As claims and counterclaims swirl about the health of the Great Barrier Reef, it can be difficult to know what to believe. A good starting point is listening to Terry Hughes, the director of the ARC Centre of Excellence for Coral Reef Studies, and listed last year by the journal Nature as one of the 10 people who matter most in science.
Professor Hughes, who regularly surveys the reef, last week stunned his Twitter followers by saying 49 per cent of shallow corals had died after two summers of bleaching.
This figure was given preliminary endorsement by Russell Reichelt, the chief executive of the Great Barrier Reef Marine Park Authority. He noted there had also been an increase in cover in the south in recent years, but added: "It is difficult to say this without sounding like I don't think the problem is serious. I certainly do."
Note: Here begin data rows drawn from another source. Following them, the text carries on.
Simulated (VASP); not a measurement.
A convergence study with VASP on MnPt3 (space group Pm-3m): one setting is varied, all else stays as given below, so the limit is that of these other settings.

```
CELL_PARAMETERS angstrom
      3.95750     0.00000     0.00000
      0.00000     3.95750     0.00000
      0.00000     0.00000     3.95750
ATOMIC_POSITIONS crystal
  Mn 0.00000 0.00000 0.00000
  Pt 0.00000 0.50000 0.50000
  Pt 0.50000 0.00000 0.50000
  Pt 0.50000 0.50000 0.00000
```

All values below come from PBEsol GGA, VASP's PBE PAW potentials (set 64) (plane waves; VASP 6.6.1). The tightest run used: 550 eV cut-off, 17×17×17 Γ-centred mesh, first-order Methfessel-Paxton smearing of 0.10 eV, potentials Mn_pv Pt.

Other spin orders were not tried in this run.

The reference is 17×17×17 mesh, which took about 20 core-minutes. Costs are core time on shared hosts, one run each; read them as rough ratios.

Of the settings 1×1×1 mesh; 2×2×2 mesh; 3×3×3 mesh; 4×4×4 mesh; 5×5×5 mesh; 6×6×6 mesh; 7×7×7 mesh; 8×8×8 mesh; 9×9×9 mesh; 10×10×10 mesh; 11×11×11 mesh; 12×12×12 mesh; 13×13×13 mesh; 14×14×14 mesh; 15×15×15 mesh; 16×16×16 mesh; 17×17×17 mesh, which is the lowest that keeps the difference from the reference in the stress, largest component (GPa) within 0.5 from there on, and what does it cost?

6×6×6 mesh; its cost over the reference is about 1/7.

If anything, serious is an understatement. The loss of half of the reef's shallow water corals is a global-scale catastrophe. It may have potentially serious ramifications in the years ahead for about 70,000 people who rely on the reef for their livelihoods.
It is linked to inflated water temperatures that scientists have tied to escalating greenhouse gas emissions. As The Age revealed, an expert panel advising the government on how to implement its plan to protect the reef says it must be re-drawn to include a focus on cutting. We agree. So far the Turnbull government has demurred.
This is indicative of a broader disconnect in the government about climate change. It says the United Nations process that led to the Paris accord is the best place to address the issue, including protecting the reef from it. Yet the best evidence suggests the emission reductions targets pledged in the French capital are nothing like enough to achieve this goal.
Of course, Australia alone cannot tackle climate change. But it can hardly expect other countries to do what is necessary if it doesn't itself. Its emissions target of a 26-28 per cent below 2005 levels by 2030 is a step up from previous commitments, but not enough for Australia to play its part in addressing the problem. Malcolm Turnbull and Environment Minister Josh Frydenberg have acknowledged the target will need to be increased, and analyses have suggested more could be done at relatively little cost. It is hoped that will be included in the review of climate policies currently under way.
The review must also address the more glaring issue: the lack of a coherent policy that can deliver even the current targets. When the government abolished the carbon price scheme in 2014, it put the "direct action" emissions reduction fund at the centre of its own response. Three years on, $2.23 billion has been spent from the budget for little obvious impact. An analysis by the Parliamentary Budget Office commissioned by the Greens found meeting the 2030 target using the fund alone would cost more than $23 billion – an unrealistic figure in budget-constrained times.
The government says the analysis is also unrealistic as the fund is only part of its response to climate change. But the other policies Mr Frydenberg cited – a National Energy Productivity Plan, reducing hydroflurocarbons, and a renewable energy target that ends in 2020 – are complementary policies, not a central measure to drive change. And it continues to support emissions intensive projects, such as the proposed Adani coal mine.
The centre of the government's response needs to be a carbon pricing scheme to encourage the shift from coal to cleaner practice. The new head of the Australian Energy Market Commission, Anne Pearson, has added her voice to the business leaders and analysts who say an emissions intensity scheme is the most effective response. It's time the government started to listen.